Board of Trustees approve mandatory fees

Students to pay nearly $600 in compulsory fees

Students could save less than $200.
Credit: 
Journal File Photo

The Board of Trustees approved mandatory fees for the 2019-20 school year on May 10, following significant changes to post-secondary education policy and fee structures in Ontario.

Compulsory fees will add up to $596.83, while optional fees will total $183.32.

In March, the Ministry of Training, Colleges, and Universities (MTCU) set up guidelines for the Student Choice Initiative (SCI), changing the way student governments and institutions charge fees to students.

The SCI was announced by the Ontario government in January, a policy that divides student fees into essential and non-essential. All fees deemed non-essential by the MTCU will become optional to students.

The guidelines state all compulsory fees must be approved by universities’ governing bodies and announced before the collection period. Institutions must set up an online portal for students to opt-out of non-essential fees.

Under the new guidelines, only services like athletics & recreations, career services, student buildings, health and counseling, academic support, student ID cards, student achievement and record, financial offices, and campus safety can be of mandatory charge for students.

Students must also be given the conditional ability to opt out of health and dental plan fees.

Under the new guidelines, the $40 JDUC redevelopment fee remains mandatory. The AMS membership fee was made optional and reduced from $89 to $51.97, but Society services such as the food bank, Queen’s Student Constables, the Peer Support Centre, and Walkhome remain mandatory.

Other Society services such as the CFRC 101.9 FM, Legal Aid, The Queen’s Journal, Sexual Assaults Centre Kingston, Sexual Health Resource Centre, and multiple bursaries were all transitioned from mandatory to optional.

“I think the Student Choice Initiative, although it generally hurt the student organizations, we do think it’s a good thing for us to be able to re-evaluate what we do and open up for collaboration, and really push the AMS forward in representation,” AMS President Auston Pierce said in an interview with The Journal.

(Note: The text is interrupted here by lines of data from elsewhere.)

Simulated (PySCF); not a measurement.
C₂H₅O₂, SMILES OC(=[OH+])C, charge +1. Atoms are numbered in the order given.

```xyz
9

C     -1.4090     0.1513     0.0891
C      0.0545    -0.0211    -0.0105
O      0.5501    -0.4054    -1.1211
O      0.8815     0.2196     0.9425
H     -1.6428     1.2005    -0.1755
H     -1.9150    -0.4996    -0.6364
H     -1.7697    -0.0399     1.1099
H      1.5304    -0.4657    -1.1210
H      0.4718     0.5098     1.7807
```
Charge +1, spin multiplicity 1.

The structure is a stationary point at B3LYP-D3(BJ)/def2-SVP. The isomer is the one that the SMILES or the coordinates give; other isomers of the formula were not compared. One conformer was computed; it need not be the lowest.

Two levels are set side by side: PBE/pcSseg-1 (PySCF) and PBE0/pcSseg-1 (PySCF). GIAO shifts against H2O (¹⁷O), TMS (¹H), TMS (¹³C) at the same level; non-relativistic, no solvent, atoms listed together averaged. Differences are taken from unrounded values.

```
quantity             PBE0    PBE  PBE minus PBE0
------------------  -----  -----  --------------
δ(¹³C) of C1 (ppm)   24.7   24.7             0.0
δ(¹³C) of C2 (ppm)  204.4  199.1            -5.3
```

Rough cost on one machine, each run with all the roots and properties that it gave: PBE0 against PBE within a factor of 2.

“While there are a lot of uncertainties, we’re still really optimistic that we’ll be able to set the tone and the message, and advocate for students,” he said.

On May 24, the Canadian Federation of Students-Ontario (CFS-O) announced it’s taking the Ford government to court over the SCI in an attempt to block the policy before it takes effect in September.

In its application for Judicial Review, the Federation argued for a complete repeal of the SCI, citing lack of consultations between students and the Ministry as a breach of procedural fairness.

The application also seeks an expedited court process to challenge the SCI before September arrives.